This is a paper that I submitted in partial fulfilment of the requirements for the PhD in Wisdom Studies at Wisdom University, following on from a 5-day intensive on The Wisdom Factor: Sacred Leadership for a world in transition, hosted by Dr Will Taegel and Dr Judith Yost. 

 

Introduction

The first note that I made to myself just before this intensive started said “Sacred leadership creates the energetic, relational and material containers for spirit to do its work”. One of the last notes I made as Dr Will Taegel summarised the week was his suggestion that sacred leadership could be about letting the eco-field come through us, what I noted as “leading from the field”. My sense is that where the latter interpretation focuses on a surrender to the field and letting it work through us, the former suggests a co-creative role of the leader with the field. I believe that we are being called on as co-creators, and that our ability to contribute appropriately is dependent on our capacity for listening to the field. It is a yin-yang dance between surrender and creation. In fact, this very dynamic tension plays out in writing a paper like this, and a PhD dissertation, in which I as the author look to ground my position in existing published knowledge, whilst at the same time adding my own creative impulse and new ideas. In this paper I will explore the different qualities of sacred leadership that could enable this sensitivity and co-creativity to be present in a leader today.

“Field”

Given the importance of the “field” to our understanding of sacred leadership, it is worth spending some time defining what is meant by that. In Wild Heart, Dr Will Taegel (2010) describes what he calls an eco-field:

I define an eco-field as that region of influence which underlies a given ecology, a specific locale. The various eco-fields emerge out of a more profound field, itself emergent from the Primordial Mind. Within the specific environment energy, exchanges occur in such a manner as to encourage the resilience and evolution of the intertwined parts making up the greater whole. (p. 10)

Rupert Sheldrake (1981) describes what he calls morphogenetic fields as energetic fields which hold memories from the past creating patterns which influence probability in the present and future, relating to collectives (eg species of plants and animals, or groupings of people).  These fields “are responsible for the characteristic form and organization of systems at all levels of complexity” and “affect subsequent similar systems by a cumulative influence that acts across both space and time” (p. 3).

The difference between Sheldrake and Taegel’s fields is that eco-fields relate to specific physical locations whereas morphogenetic fields relate to collectives of organisms. They both hold memory of the past and literally in-form the present and future.

Alongside this sense of a field as something that holds memory and patterns that inform where we are and where we are going, there exists a pull from the future, the creative impulse of eros, the meaningful movement of telos towards oneness. An energetic field is a dynamic combination of existing patterns and movement towards uniqueness in wholeness (The Kybalion, 60-61). When we tune in to a field we can access both: existing knowledge and inspiration for taking the next steps into new territory.
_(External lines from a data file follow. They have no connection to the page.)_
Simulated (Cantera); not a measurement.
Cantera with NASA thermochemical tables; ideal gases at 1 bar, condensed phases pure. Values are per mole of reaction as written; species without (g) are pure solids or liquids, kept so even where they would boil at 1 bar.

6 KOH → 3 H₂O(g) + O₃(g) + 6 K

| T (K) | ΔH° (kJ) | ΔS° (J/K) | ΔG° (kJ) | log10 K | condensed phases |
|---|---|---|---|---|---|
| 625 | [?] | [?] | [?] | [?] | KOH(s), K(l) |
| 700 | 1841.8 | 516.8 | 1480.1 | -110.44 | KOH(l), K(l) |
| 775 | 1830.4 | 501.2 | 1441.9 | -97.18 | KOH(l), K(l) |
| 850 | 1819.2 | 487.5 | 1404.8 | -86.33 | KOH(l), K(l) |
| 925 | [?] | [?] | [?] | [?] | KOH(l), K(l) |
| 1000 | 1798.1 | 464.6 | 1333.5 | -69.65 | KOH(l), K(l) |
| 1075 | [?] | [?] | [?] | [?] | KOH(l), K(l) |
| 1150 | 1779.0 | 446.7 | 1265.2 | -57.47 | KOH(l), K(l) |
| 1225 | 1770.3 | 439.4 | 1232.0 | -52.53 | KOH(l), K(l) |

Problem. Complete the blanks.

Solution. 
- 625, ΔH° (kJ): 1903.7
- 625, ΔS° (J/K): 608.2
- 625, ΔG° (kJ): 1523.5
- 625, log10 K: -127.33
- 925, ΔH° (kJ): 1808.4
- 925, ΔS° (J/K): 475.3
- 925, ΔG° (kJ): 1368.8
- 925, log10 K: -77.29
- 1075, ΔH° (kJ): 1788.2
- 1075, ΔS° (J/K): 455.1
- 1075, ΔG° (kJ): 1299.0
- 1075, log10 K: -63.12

Presencing Qualities of Sacred Leadership

I start with a description of the qualities that enable us to be present with the field and be guided by it. Later on I will look at qualities for co-creation.

“Can you coax your mind from its wandering / and keep to the original oneness?” the Tao te Ching asks (Lao Tzu, 1999). This points to the place of inner stillness from which we can access field intelligence. The field is a field of potential energy, as described in quantum physics. The moment that we try to observe this “quantum” field with our cognitive mind, we bring it out of the potential wave form into coherent wave form, meaning that we can never actually access the quantum potential state with our cognition (Talbot 1991). This is why we need to still our analytical mind and light up our more intuitive senses to be able to access this field (Andeweg 2009). The Tao te Ching is essentially a guide to that state of being.

This concept has been popularised in the world of organisational development in recent years by the work of Joseph Jaworski, Peter Senge, Otto Scharmer and Betty Sue Flowers, as what they call “presencing” (Senge et al, 2004). It is what Scharmer calls the “blind spot of leadership”, that ability to find inner stillness and deep knowing that guides us to take wise and better informed decisions.

In Ervin Laszlo’s understanding of what he calls the Akashic Field (Laszlo 2004), there is a field that holds all the information that has ever existed and will ever exist. We can access any knowledge we want by attuning ourselves to this field and asking clearly what we want to know. To do this however requires that we activate our intuitive dimension and quiet our rational mind.

The rational mind does have a role in working with information gathered from an energetic field. Information from a field can come to us in many different forms. Sometimes in words, but also in images, feelings or other sensations. Each individual needs to work out what their energetic language is, and what different sensations actually tell us. This is where the rational mind comes in. Energy has many different qualities and functions, and to be able to interpret, communicate about and work with energy, we need to be able to discern those diverse qualities. Working with a shared conceptual framework of energetic terms, such as that developed by Hans Andeweg in his ECOtherapy practice (Andeweg 2009), enables us to work together in the energetic domain, exchanging our experiences and drawing conclusions.

The important thing is that we first access the sensation through our intuitive abilities and only after that engage our analytical mind to discern, translate and communicate what we have experienced. This was one of the main lessons learned by Dr Robert Jahn and Brenda Dunne in their 28 years of Princeton Engineering Anomalies Research (Jahn & Dunne 2005). They emphasised how important it was to apply their analytical filters only after all the subjective intuitive data had been completely relayed.

Co-Creative Qualities of Sacred Leadership

One of the risks, as we rebound from a strongly yang-oriented culture, is that we take refuge in the yin-based receptive mode of purely being followers of the field. We surrender our agency in a reassuring belief that all is one and that I actually don’t need to do anything as I will be moved by the life process itself. While this is true at one level, it has embedded within in a separation – that of myself and that unifying life force. In this belief, we abdicate our calling and responsibilities as co-creative beings who are ourselves the life force, who are made “in the image of God” to live and co-create as powerful expressions of life and spirit that is all but static. It is in fact, ex-static.

This is the world that came alive in the Sacred Leadership intensive when we stepped out of the theory and models into the life experience itself. It showed up in the stories of the four female priests as they grappled with their leadership in the faith communities. It showed up in the four female leaders of consciousness-based communities, who shared their journeys of negotiating collective co-creation processes within a container that could hold and channel spirit. It showed up in our experiences at Enchanted Rock, where we were literally moved by the energy of that place and its eco-field, moved in the way that we were ready for at that time in each of our journeys. It showed up in the Integrative Decision Making process that I facilitated with the emerging student voice. These examples were all about life and life experiences. In them is the erotic  energy of co-creation, of telos as we seek our way towards greater unity.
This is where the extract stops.